Editor’s note: This is the first of a series of articles looking at the Republican candidates for Utah’s open 3rd Congressional District seat.

Military veteran Stewart Peay has a practical political philosophy he wants to bring to Utah’s crowded 3rd Congressional District race. Lawmakers, just like service members, are there to do a job so important they can’t let partisan obstructionism get in the way of moving the mission forward, he says.

As one of five Republicans to qualify for the June 25 primary election for the open House seat, Peay, who was endorsed by Sen. Mitt Romney last week, is trying to differentiate himself with his stance on Ukraine and his approach to public service.

“The Republican Party in the United States Congress has kind of come to a crossroads,” Peay said in an interview with the Deseret News editorial board on Wednesday. “There’s a chaos caucus,” he said, “who wants to spend a lot of time pounding their fists and accomplishing very little.” And then there’s a “second path ... taking small wins, moving our economy forward, moving our national defense forward, moving our immigration forward.”

Peay supports aid for Ukraine

In addition to taking a firm stance on continued support for Ukraine in its defensive war against Russia, Peay has sought to align himself with Utah Gov. Spencer Cox, current 3rd District Rep. John Curtis and Romney.

“I believe in the civility we’ve seen from Cox, the pragmatism you see from John Curtis, and the bipartisanship you see from Mitt Romney,” Peay said.

Romney — Peay’s uncle-in-law — endorsed Peay on May 8. At the time, Peay told the Deseret News the endorsement was not a family favor and indicated that he was a serious candidate and would be a responsible legislator.
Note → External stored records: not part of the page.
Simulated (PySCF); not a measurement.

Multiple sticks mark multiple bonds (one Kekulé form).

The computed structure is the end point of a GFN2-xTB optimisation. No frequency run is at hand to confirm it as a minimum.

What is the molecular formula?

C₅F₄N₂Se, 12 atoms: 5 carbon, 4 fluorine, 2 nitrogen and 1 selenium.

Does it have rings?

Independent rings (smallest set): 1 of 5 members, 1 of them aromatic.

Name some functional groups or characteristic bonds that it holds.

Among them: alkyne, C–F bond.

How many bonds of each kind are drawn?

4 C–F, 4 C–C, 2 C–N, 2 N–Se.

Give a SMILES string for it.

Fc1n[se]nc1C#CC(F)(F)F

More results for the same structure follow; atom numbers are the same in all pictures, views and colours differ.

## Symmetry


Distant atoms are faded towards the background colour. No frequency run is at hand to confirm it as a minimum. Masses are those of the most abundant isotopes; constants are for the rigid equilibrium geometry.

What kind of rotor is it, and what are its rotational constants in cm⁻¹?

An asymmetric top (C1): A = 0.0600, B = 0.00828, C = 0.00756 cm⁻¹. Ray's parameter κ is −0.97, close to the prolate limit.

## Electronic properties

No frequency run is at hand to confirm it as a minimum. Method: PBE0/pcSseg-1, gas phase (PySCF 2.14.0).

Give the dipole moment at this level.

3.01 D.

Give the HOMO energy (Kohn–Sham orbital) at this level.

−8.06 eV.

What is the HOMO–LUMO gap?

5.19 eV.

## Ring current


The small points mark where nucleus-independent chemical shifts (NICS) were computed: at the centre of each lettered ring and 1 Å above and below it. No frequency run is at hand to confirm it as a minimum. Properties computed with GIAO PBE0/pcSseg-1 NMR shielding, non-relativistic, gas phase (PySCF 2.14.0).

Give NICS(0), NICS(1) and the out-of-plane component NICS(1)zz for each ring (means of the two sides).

Despite growing pressure from former President Donald Trump and an increasingly isolationist wing of the Republican Party, Peay believes that military support for Ukraine would be a no-brainer for “(Ronald) Reagan and conservatives for the decades that have led up to this.”

“We have a duty that goes back to the Reagan belief of supporting those who will fight for their freedom, which the Ukrainians clearly will,” Peay said. “We need to show that we are not going to allow the Western world to be pushed around.”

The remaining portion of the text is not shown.